Overview of achieving a specific DPDK line rate

To achieve a specific Data Plane Development Kit (DPDK) line rate, deploy a Node Tuning Operator and configure Single Root I/O Virtualization (SR-IOV). You must also tune the DPDK settings for the following resources:

  • Isolated CPUs

  • Hugepages

  • The topology scheduler

In previous versions of OKD, the Performance Addon Operator was used to implement automatic tuning to achieve low latency performance for OKD applications. In OKD 4.11 and later, this functionality is part of the Node Tuning Operator.

DPDK test environment

The following diagram shows the components of a traffic-testing environment:

DPDK test environment

  • Traffic generator: An application that can generate high-volume packet traffic.
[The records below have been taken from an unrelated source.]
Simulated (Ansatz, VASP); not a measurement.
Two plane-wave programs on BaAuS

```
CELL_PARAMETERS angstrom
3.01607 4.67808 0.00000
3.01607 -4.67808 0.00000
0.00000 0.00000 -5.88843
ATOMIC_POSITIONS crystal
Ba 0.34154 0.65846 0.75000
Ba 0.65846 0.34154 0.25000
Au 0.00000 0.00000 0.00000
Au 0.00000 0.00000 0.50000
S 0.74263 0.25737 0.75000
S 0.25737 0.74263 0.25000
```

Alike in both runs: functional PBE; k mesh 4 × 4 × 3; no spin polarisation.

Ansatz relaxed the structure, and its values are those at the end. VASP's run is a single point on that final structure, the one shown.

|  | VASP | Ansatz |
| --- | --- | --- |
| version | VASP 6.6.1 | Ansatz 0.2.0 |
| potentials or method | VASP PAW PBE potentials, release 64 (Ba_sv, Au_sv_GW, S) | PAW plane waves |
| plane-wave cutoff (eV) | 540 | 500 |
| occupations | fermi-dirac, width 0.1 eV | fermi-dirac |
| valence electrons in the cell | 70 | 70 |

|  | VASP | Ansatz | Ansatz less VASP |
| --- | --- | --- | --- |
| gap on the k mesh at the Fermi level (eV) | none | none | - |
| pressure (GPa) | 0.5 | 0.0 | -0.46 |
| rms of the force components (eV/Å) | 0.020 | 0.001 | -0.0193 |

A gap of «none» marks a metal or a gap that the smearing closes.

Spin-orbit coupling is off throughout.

  • SR-IOV-supporting NIC: A network interface card compatible with SR-IOV. The card runs a number of virtual functions on a physical interface.

  • Physical Function (PF): A PCI Express (PCIe) function of a network adapter that supports the SR-IOV interface.

  • Virtual Function (VF): A lightweight PCIe function on a network adapter that supports SR-IOV. The VF is associated with the PCIe PF on the network adapter. The VF represents a virtualized instance of the network adapter.

  • Switch: A network switch. Nodes can also be connected back-to-back.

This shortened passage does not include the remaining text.